For nearly a century, the aluminum industry provided some of the best-paid manufacturing jobs in rural America.
The industry boomed from the early 1900s through the post-WWII years, as the new lightweight metal was used for ships and airplanes, home appliances and food packaging. Sprawling smelting and rolling operations, which use a massive amount of electricity, were built along major U.S. rivers with hydroelectric resources, such as the Columbia and St. Lawrence.
Many of the hard manual-labor jobs at aluminum smelters required no more than a high school education. The work was steady as long as the U.S. economy was growing. And the jobs, many of them with union representation, paid wages that could support a family, along with health and pension benefits for a secure retirement.
But the industry’s footprint in the U.S. has been shrinking for several decades. There are fewer factories and fewer jobs. Since the early 2000s, the decline has been precipitous, as U.S. producers faced plummeting world commodity prices in the wake of a major recession and a flood of cheap aluminum from China, which the U.S. government alleges has engaged in unfair trade practices in order to gain market share from U.S. competitors.
Aluminum production has slowed down in the last few decades.
In November 2015, Alcoa, the oldest and biggest American aluminum producer, announced it was curtailing domestic production in the face of poor global market conditions and said it would close several of its remaining primary smelters in the U.S., including those in Massena, New York and Wenatchee, Washington. In all, more than 1,000 aluminum workers nationwide were to be laid off.
The news hit the affected communities hard. Bob Smith, president of Steelworkers Local 420 in Massena, had just made the first mortgage payment on a house he’d built for his young family. That day, he was installing a furnace and said he found himself “in the crawlspace, looking down and just seeing the tears hitting the ground. So that’s what we went through.”
Mark Goodfellow, Bob Smith and David LaClair Jr., leaders of Steelworkers Local 420 in Massena. The Steelworkers organized with other unions.
The Steelworkers organized with other local unions. Local officials and businesspeople pressured state elected leaders. And three weeks after the original closure announcement, Alcoa and Gov. Andrew Cuomo announced a deal to keep the Massena smelter open and maintain 600 jobs at the facility through March 2019. Alcoa would receive financial incentives from the state economic development agency and the state power authority totaling $73 million, subject to specific performance targets, and also subject to significant financial penalties if it did not meet them.
But even with these 600 jobs saved, and protected for several more years, Massena has seen an exodus of jobs, companies and families in recent decades. Alcoa’s operations have been downsized and General Motors’ car plant closed in 2008.
Unemployment in St. Lawrence County is 6.1 percent as of December, among the worst in the state. Main Street in downtown has a lot of boarded-up storefronts.

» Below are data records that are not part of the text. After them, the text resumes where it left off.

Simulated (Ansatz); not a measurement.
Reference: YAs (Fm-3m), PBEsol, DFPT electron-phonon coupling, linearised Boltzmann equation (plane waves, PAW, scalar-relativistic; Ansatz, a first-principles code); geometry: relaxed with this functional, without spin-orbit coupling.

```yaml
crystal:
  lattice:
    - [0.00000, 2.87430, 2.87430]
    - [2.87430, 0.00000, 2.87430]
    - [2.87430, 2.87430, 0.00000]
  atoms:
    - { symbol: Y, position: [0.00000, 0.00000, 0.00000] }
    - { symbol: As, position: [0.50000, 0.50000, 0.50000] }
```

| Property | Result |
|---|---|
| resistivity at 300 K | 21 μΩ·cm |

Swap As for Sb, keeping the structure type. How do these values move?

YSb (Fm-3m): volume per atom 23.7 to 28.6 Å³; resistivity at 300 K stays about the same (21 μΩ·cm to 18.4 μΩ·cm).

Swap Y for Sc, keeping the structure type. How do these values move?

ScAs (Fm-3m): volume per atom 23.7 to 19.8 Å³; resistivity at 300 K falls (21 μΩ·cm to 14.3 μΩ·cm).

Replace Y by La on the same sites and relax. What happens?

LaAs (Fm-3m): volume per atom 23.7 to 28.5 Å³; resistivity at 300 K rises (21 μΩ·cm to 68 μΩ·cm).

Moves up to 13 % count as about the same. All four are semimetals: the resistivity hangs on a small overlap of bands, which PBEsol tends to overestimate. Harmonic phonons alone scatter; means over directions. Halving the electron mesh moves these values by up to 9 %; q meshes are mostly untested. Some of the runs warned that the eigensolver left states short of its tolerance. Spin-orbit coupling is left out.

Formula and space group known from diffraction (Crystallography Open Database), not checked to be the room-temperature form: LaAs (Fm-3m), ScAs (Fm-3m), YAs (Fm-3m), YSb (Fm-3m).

“You can’t drive a street in this town without seeing a house or two is for sale, if not run down,” said union aluminum worker David LaClair. “The drugs have moved in.”
Erin Covell, a guidance counselor at Massena Central High, represents the American Federation of Teachers in town. She helped organize a “People Over Profits” rally to pressure Alcoa. She’s seen the result of deindustrialization in her school as well-paid jobs for high school graduates disappeared.
Guidance counselor Erin Covell at Massena Central High has seen well-paying jobs for high school graduates disappear.
“We have started helping students with food and clothing and shelter, not just the student, but their entire family,” Covell said.
There are now economic development plans going forward on Massena’s riverfront, which Karen Saint Hilaire, a former county administrator and business professor at the State University of New York, said is a good start for reviving the local economy.
But she’s skeptical about the $73 million in state financial incentives and power-cost assistance that Alcoa received to keep the jobs and smelter in Massena.
“It’s outrageous, and it makes no economic sense. It’s more money than any of those people working out there make,” St. Hilaire said. “However, I’m totally glad that it happened because it at least buys us three years to do something else.”
St. Hilaire has convened a Facebook group to promote innovation in local agriculture, education and small business investment.
On a Friday night at the local hockey arena, a packed crowd showed strong civic spirit, cheering on the local high school boys team, the Red Raiders. Jim Hidy had come out to watch the game. He’s a former mayor of Massena and a retired General Motors worker.
“Hockey’s tremendous up here, just keeps the community together,” he said.
The Massena Red Raiders play McQuaid Jesuit at the town hockey arena in Massena, New York.
Hidy supported Donald Trump in the 2016 election.
“I felt we needed a businessman running the business. When you get the industries back here, when you get fair trade agreements, middle-class America will benefit.”
Alcoa has not committed to keeping the Massena smelter open after its financial deal with New York State expires in 2019.